Or maybe, you’re cool cucumber and totally fine with the notion of losing likes on Instagram. As someone who teaches IG strategy, I felt all eyes and ears on me when the company made this mind-blowing announcement, and so I did what I often do. I took to Instagram itself to give y’all a breakdown on why I believe this actually isn’t the end of the world.

Seriously! I’m kinda into it, if I’m being totally honest. I know, I know, we don’t like change, and this is a BIG one coming to everyone’s favorite app. And it can be especially frightening when you run much of your business from the app (*cough, cough, this is why I always push building your business on your OWN land, aka an email list!*). I get it, the fear and the aggravation.

But truly, I don’t think this will harm business or take away from the good experience that can come with Instagram. The community, the positive interactions, the storytelling and camaraderie, AND the real results. The fact is, you’ll still be able to see your own likes — it’s just everyone else who won’t be able to see them! And you, theirs. It’s sort of brilliant, the more I think about it, and here are 3 big reasons why.

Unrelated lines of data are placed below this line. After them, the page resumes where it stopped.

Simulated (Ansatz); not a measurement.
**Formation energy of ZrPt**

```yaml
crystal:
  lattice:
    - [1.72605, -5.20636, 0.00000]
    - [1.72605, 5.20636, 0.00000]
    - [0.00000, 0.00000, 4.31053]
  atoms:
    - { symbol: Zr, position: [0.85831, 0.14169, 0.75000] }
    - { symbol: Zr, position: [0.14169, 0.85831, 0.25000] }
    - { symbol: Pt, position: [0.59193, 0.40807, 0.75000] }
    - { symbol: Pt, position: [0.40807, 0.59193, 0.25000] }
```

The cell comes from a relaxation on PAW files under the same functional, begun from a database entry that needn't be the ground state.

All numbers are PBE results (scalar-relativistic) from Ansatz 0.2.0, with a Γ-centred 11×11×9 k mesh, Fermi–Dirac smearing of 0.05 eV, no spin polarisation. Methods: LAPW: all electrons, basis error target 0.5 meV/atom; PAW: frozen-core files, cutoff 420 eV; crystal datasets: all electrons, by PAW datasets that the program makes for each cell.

1. You can start measuring your success on IG with real results.

Have you found yourself complaining that your engagement is down? Womp, womp. Welcome to the club. The thing is, so many IG users spend their time measuring their success with vanity metrics: the number of likes or followers, the amount of comments a post gets. But really, does “liking” a photo actually do anything beyond giving you a quick ego boost?

Liking a post is literally the most mindless thing you can do to engage on the app (harsh, but true if you think about it). It doesn’t show legit interest in your business or story. Sure, some people who like your posts are actually interested, but they’re the ones who will then follow through on that interest by contacting you or landing on your website or sending you a comment or DM. A ‘like’ literally means nothing in terms of growth or success — and it certainly doesn’t pay the bills.

Things you can focus on instead of counting likes (or waving them buh-bye)? Building a community. Serving your followers. Growing an email list. Making sales. Booking clients. Driving impact. Tracking actual, real, business-flourishing results that matter!

2. You can begin focusing more on impact over popularity.

Woo-eee, sorry y’all but I’m bringing the heat today! You know I love Instagram and am obsessed with utilizing it smartly to grow businesses. But it’s become this popularity contest, one that people are desperately aching to win. (So much so that many people have bought likes and followers to just get ahead. *face palm*)

Truth: Popular doesn’t pay the bills. If you compared a biz post on my Instagram to one about Conley, you’d see the Coco posts slam everything else in terms of engagement. I can’t blame my followers for liking a cute baby photo, but at the end of the day, popular doesn’t pay bills. (Although, I’ll ALWAYS post photos of Coco!)

My posts that seemingly perform the “worst” number-wise are the ones moving the needle MOST in my business. They’re the ones reaching the right part of my audience — those who are ready to take action. And now I feel free to focus more on those needle-movers because my engagement numbers and vanity metrics won’t be weighing me down!

3. You can finally kick comparison to the curb — hallelujah!

This is honestly what I’m most excited about Instagram removing likes. Praise the Lord, hallelujah, we all get a bit of a break from the comparison game. It doesn’t matter if you’re 15 or 55, we’ve all sat and watched our friends’ or peers’ likes rack up. And then we compare ourselves, wondering how we measure up.

It’s not even a conscious thing. It happens because we’re human, and we’re made to regularly wonder if we’re good enough. Removing this major marker for perceived worth is such a glorious, freeing, wonderful thing that we can ALL benefit from. Your business isn’t going to tank; your followers aren’t going to disappear.

In fact, I think if we think about it in the right way, Instagram getting rid of likes will only drive more growth and deeper connection. I think the bigger focus for creators is going to be on IG stories and getting engagement there, which is amazing.

And using hashtags in a smart way will be even more impactful for your posts (peep the recent hashtag deep dive episode I did here to grab ALL my tips!). I personally feel free by the likes being removed because we can post without fear of judgement, whether it’s a paid campaign or something we’re passionate about that may only speak to a segment of our audience.

So, have fun with it! Push limits, experiment, and get out there. You’ve always had total freedom to do so, but now there’s less pressure, you know? If you agree, go ahead and share this post with your followers — some of whom I’m sure are panicking, if they’re anything like the rest of the world — to let them know it’s going to be okay! More than that, it’s going to be really, really great.

Ready to get clear on your IG strategy?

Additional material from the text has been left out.